#15: Read some perspectives on Web 2.0. Future of Libraries.
I'm reading the "Away from the 'icebergs' " perspective and I agree with Rick Anderson's views on the "just in case" collection. When I do collection building and I see the areas in which my middle school library is deemed lacking, I have the sneaking feeling that no one will ever check out the books that the "collection development experts" want me to buy. I don't need a "just in case" collection when all the information my students want is on the Internet. Collection development made sense when all materials had to be print materials, but that's not how students want to obtain their information these days.

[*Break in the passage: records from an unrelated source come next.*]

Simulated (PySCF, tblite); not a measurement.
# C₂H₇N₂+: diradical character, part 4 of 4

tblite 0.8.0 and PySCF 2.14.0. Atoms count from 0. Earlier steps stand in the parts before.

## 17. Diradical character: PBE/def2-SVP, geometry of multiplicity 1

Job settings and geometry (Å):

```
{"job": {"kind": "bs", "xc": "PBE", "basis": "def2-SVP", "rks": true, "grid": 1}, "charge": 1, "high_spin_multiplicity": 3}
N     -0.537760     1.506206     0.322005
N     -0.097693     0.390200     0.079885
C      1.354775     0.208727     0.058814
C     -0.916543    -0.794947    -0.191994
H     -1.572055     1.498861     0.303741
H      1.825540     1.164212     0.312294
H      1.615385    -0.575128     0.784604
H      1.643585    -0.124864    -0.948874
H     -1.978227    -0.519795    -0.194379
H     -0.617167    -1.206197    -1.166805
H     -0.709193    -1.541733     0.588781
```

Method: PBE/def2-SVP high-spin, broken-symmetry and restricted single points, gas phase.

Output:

Library 2.0, for me, means using the resources available on the Web to make information accessible to my library patrons. For school libraries, there are limitations imposed by our tech department, based on receiving government funding. It is against our school district rules to be able to access email other than school district email, blogs, instant messaging, wikis -- any means by which students can send or receive personal messages from non-approved personel. As I understand it, this restriction is related to our district receiving government funding. We didn't use to have this restriction -- it's all come about in the last couple of years.
My school library is able to use Web 2.0 blogs that are made within the School Center Web platform, for which our district pays an annual fee. It supposedly helps to keep students from accessing blog topics that would not be age-appropriate. (It doesn't block YouTube, though, and students access all kinds of materials on that, so blocking teacher access to many of the Web 2.0 materials -- like blogger -- really does not make a lot of sense.)